The local business community is planning to intensify its educational programme on intellectual property (IP), in the wake of the conviction this week of a Bridgetown businessman for selling fake PUMA products.
In a landmark decision, Director of Ouch Boutique Grenville Ricardo Delpeache was found guilty of selling counterfeit products from Rihanna’s PUMA line and is due to know his fate on April 17, 2018 when he returns to court for sentencing, which Magistrate Graveney Bannister said could be a maximum fine of $10,000 or six months in prison, although he said a jail sentence was unlikely.
While opting not to comment on the Delpeache case, Executive Director of the Barbados Chamber of Commerce and Industry (BCCI) Carlos Wharton told Barbados TODAY the private sector grouping would do all it could to bring members up-to-date on their rights and obligation under the relevant IP laws.

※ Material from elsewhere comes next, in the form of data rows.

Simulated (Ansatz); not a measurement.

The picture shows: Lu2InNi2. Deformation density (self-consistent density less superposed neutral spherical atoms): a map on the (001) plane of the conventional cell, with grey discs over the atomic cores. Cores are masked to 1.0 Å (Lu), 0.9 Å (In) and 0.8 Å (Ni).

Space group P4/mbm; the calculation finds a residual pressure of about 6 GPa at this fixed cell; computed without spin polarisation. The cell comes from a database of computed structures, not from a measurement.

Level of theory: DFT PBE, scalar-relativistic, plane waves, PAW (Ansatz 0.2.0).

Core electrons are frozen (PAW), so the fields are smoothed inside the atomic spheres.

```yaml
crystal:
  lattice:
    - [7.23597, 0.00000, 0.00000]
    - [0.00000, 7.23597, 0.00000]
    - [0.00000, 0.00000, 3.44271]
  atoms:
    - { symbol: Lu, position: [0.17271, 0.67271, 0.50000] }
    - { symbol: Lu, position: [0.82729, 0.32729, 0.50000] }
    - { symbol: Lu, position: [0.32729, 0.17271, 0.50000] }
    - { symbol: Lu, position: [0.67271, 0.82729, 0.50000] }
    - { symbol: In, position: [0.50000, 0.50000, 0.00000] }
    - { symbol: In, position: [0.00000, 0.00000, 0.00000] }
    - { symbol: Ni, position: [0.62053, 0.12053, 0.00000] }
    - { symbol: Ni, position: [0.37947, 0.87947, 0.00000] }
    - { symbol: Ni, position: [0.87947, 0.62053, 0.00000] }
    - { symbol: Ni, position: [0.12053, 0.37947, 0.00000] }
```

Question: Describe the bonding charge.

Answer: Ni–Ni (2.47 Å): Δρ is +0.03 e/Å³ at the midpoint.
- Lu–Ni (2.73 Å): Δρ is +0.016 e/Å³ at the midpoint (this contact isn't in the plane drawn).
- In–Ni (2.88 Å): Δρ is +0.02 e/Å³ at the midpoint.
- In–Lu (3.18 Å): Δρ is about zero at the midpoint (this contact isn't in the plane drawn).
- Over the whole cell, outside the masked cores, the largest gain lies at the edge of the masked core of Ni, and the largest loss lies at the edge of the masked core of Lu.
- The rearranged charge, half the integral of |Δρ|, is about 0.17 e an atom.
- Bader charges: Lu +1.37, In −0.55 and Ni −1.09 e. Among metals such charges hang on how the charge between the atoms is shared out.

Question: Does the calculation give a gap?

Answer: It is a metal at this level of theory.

“We are acutely aware that matters relating to intellectual property are issues that we have to bring to our membership. We are hoping to conduct a couple events that will focus on intellectual property and this includes issues relating to protection of personal data. As usual a lot of these things are contingent on time and resources that are available, but our intention is to look at intellectual property,” Wharton said.
“Not only because of what happened in this recent ruling, but in the 21st century intellectual property is a fundamental regulatory dispute when you are dealing with any form of international business. So we figure that it is very important for people to appreciate their rights and obligation under intellectual property legislation. It is very important for sure,” he added.
When the 44-year-old Delpeache appeared in court earlier this week he said he had believed he was buying genuine PUMA products when he purchased them from storefronts in the United States.
“I only shop in storefronts [that] I believe to be registered and governed under US laws,” the Passage Gardens, Passage Road, St Michael man had told the court, insisting that he believed he was buying genuine PUMA “because they were marked PUMA”.
One businessman, who has been in the clothing retail business for more than two decades but did not want to be identified, told Barbados TODAY while he did not support the selling of knock-offs products as genuine, it was also easy for any store operator to be tricked into thinking they were buying the real thing.
“I have been in the business for years, but it is possible that you can get fooled. It is very possible,” he stressed.
Delpeache’s attorney-at-law Satcha Kissoon, who gave notice of his intention to appeal the verdict, said the court ruling would have consequences for small businesses here.
“This is going to have a ripple effect and a serious problem for most Barbadians because they get their goods from the same suppliers as Mr Delpeache. They go into the . . . various storefronts in New York and Miami. They rely on the integrity of the people who say they are selling genuine products and they have no reason or cause to go behind them to check. So it is going to cause a serious problem for every storeowners here,” Kissoon had explained to Barbados TODAY immediately following the decision.
A second counterfeit case, this one involving Rihanna’s 53-year-old uncle Leroy Fitzgerald Brathwaite, is also scheduled to go before the court.